In the minds of most editors, journalists and contributors at The Independent, the Israeli-Palestinian Conflict is a straight-forward story of the weak against the powerful, the privleged against the unprivileged, the oppressed and their oppressors.
The fundamental ‘progressive’ principle to which they seem wedded as professional purveyors of news and opinion – to comfort the afflicted and afflict the powerful – is channeled to reveal Israeli culpability, examine the body politic’s darkest inclinations and expose the atavism of heart of modern Zionism. Palestinians, within this ideological framing, are to be championed, comforted, pitied and humanised – but certainly never critically examined nor taken seriously as moral agents who control their own destiny.
In assigning an op-ed to a young British Jew named Emily Hilton (As a young Jew, the news coming out of Israel makes me feel hopeless about ending the occupation, Jan. 10), Indy editors were certain that, regardless of the particulars, the words would abide by the secular catechisms of this moral tale.
Hilton, a board member of Yachad UK and a New Israel Fund UK Fellow, like so many of her political fellow travelers in the US and UK, believes the root cause of most of what plagues the region can be explained by Israel’s 50 year occupation of the West Bank – a theory of political causality so absolute that it necessarily usurps all other particulars, and negates the role of individual actors.

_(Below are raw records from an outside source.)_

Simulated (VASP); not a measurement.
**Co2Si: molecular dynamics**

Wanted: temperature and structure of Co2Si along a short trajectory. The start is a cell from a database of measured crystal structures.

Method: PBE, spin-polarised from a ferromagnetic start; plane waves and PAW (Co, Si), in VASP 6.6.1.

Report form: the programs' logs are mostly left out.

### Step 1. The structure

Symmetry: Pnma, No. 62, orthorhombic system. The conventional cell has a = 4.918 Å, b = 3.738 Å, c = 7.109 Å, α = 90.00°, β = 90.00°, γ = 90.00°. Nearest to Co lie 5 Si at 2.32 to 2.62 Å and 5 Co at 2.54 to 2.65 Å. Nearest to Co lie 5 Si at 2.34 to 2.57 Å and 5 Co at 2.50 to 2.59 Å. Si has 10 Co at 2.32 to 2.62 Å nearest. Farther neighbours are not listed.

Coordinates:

The occupation, according to Hilton, is what drives Israeli soldiers to shoot incapacitated Palestinian attackers and what drives Palestinian terrorists to stab Israelis in the chest. Except that, even here, in what she would likely claim was an expression of empathy towards the occupier, the precise words she uses in her opening are quite revealing.
Five decades of occupation is what led an Israeli soldier, Elor Azaria, to shoot an incapacitated Palestinian man lying on the ground in the head, with 67 per cent of the country now supporting a pardon for his conviction. It is 50 years of occupation that drives someone to take a knife and stab a person in the chest while they wait for their friends by the walls of Old City. It’s what leads to a truck being driven into a public bus stop killing four people.
In all three examples, only in the first, where the Israeli is the instigator of lethal violence, is the national identity of the actor revealed. Whilst an “Israeli” soldier killed a “Palestinian” man, “someone” took a knife and stabbed a “person” in the chest, and a “truck” was driven into a public bus stop killing four “people”.
Though some of her prose seems intentionally vague in an attempt, perhaps, to display fairness, expressing her generation’s dismay over a “slew of violence” and the “cycle of oppression, violence and retaliation”, most of it betrays her proclivity towards viewing the Palestinians as victims only.
My generation hasn’t lived through an existential threat to Israel’s existence. For me, my relationship with Israel began with the Rabin assassination, the second intifada, and two wars in Gaza – all episodes of extreme aggression that, in my view, seem underpinned by the dehumanisation of Palestinians.
For Hilton, two wars against a very specific antisemitic extremist group, and five years of coordinated Palestinian terror against Israeli civilians, is alternately generalized “aggression” or conflicts reflecting the denial of Palestinian humanity. Of course, Hilton seems breezily disinterested in the ‘relationship’ of most Israelis to these fateful years – a tale involving a Oslo generation once hopeful about an inevitable peace, only to be traumatised by an unending war.
Britons of Hilton’s generation can’t understand the current Israeli political milieu without appreciating how the decidedly inhuman terrorist violence of the second intifada, in response to an Israeli peace offer which included a contiguous Palestinian state, shattered their grandest illusions.
Similarly, those in her London political circle who understandably have grown weary over the continued occupation can’t truly comprehend Israeli political caution over efforts to achieve two states without appreciating the aftermath of the Gaza withdrawal – in which an occupation was ended, and yet, not peace, but extremism, terror, and war followed.
Indeed, further in her op-ed, Hilton explains that the occupation is sustained by the belief “that the people you are ruling over are going to try and hurt you”, suggesting, it seems, that the fear of Palestinian extremism, incitement and violence is not based on a sober understanding of actual Israeli experiences since Oslo, but on some irrational phobia of a benign minority.
In her penultimate paragraph, Hilton boasts of the time she spent last summer in the West Bank “with a Jewish group carrying out solidarity work with Palestinian communities”, demonstrating, she explains, “the power of human relationships in challenging narratives that are created around the other”.
However, by turning a complex and vexing political dispute into a binary moral paradigm, reducing the historical and diplomatic complexities of a more than 100 year-long conflict to one territorial dispute, and dismissing authentic, historically-informed Israeli fears of Palestinian intentions as nothing more than a failure of empathy and imagination, Emily Hilton is certainly not “challenging narratives”.
Rather, she’s coldly ignoring the reality of Israeli and Jewish experience, illiberally denying Palestinian agency and predictably reinforcing her own political community’s echo chamber.